Then and presumably now, however, the first option in a situation like this is generally to cut costs, rather than output. I saw this in the mid-1980s, when oil prices fell by nearly 60% and took more than a decade to recover fully, then again in the late '90s, and during periodic, smaller market corrections. Suppliers were squeezed, big projects deferred, and employees saw travel, raises and benefits curtailed. Similar actions now could make a difference in keeping new shale drilling going.

Even for relatively efficient operators, it can be surprising how much expense can be reduced without affecting near-term productivity, and many of those savings would persist if prices recovered. LTO producers might ultimately become more profitable after weathering a period of weak prices.

A heightened focus on costs would also likely extend beyond producing company budgets and supplier agreements. One of the biggest non-production costs for LTO is transportation, whether paid directly by the producer or deducted by the purchaser from the market price.  Because of its rapid growth and the constraints of existing infrastructure, a high proportion of LTO output must currently be shipped by rail--up to one million bpd in the second quarter of 2014.

Rail offers flexibility and can reach many destinations, but it is expensive.  For example, if it costs over $10/bbl to ship Bakken crude to the Gulf Coast by rail, that means that with WTI at $78/bbl the producer might realize less than $70/bbl at the wellhead.  Pipelines are often cheaper to use, though not in all cases. The current tariff on the existing Keystone Pipeline for taking oil from the Canadian border to Cushing, OK, the storage hub for WTI, works out to around $4/bbl. If oil prices stayed low for a while, that might increase interest in the proposed Bakken Marketlink Project. It would connect the Bakken shale operations to the Keystone XL pipeline, the prospects for which look decidedly better after the outcome of Tuesday's mid-term election.

Another aspect of transportation costs that could come under a different kind of pressure relates to federal restrictions on shipping oil and petroleum products by vessel between US ports. Under the "Jones Act", only US-flagged, -owned and -crewed ships can perform such deliveries, even though the rates for such shipments are normally significantly higher than on foreign-flag tankers in comparable service. This is a significant factor in current petroleum trade patterns, in which refined products from Gulf Coast refineries are often shipped halfway around the world, while blenders and marketers on the east and west coasts must import gasoline and other products from outside North America.

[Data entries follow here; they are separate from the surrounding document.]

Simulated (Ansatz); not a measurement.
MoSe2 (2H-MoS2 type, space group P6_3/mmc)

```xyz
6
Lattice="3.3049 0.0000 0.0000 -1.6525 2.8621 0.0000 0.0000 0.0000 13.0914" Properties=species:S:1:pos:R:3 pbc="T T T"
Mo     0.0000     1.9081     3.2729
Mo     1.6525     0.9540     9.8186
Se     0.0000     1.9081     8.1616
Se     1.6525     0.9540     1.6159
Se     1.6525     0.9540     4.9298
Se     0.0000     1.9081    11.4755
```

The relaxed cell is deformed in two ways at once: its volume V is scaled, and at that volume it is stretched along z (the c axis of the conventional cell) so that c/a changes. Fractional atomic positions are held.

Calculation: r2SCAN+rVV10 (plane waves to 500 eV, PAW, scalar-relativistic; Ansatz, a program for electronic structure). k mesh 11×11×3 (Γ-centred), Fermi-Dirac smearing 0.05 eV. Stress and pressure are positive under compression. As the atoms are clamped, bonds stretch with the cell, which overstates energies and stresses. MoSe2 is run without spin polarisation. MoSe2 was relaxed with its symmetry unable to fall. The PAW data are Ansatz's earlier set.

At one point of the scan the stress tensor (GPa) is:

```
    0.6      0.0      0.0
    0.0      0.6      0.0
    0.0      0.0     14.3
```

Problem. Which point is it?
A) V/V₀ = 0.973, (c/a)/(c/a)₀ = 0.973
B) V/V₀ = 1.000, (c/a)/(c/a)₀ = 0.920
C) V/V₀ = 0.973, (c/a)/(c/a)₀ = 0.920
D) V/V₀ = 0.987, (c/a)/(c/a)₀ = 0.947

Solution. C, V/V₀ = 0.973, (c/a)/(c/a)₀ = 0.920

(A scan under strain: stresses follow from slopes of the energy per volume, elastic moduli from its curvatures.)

And as long as US crude oil exports are prohibited, with a few exceptions, the combination of the Jones Act and the export ban effectively keep LTO bottled up on the Gulf Coast--depressing its price--or force it onto rail. Amending the Jones Act to exempt LTO, or the issuance of a waiver to that effect from the Executive Branch, could increase producers' margins while expanding the supply options for US refineries on the other coasts. I wouldn't be surprised to see this taken up by the new Congress early next year.

 Based on the current behavior of oil markets, the global impact of the US shale oil boom has been greater than many expected and seems very much in the national interest of the US--and of US consumers--to keep it going. It remains to be seen whether measures such as new pipeline infrastructure and reform of shipping regulations, together with more traditional forms of expense reduction, could boost producers' returns on LTO sufficiently to sustain drilling at roughly current rates while oil prices are weak. 

Even if both drilling and tight oil production slowed for a while, this price correction won't spell the end of the shale boom. As the Heard on the Street column in the Wall Street Journal put it recently, "Once someone has cracked it, it can't be unlearned. Barring a prolonged period of very low prices, the US oil industry isn't about to disintegrate." Rather than an existential crisis, the current weakness in oil markets looks like a test of adaptability for this new but important energy sector.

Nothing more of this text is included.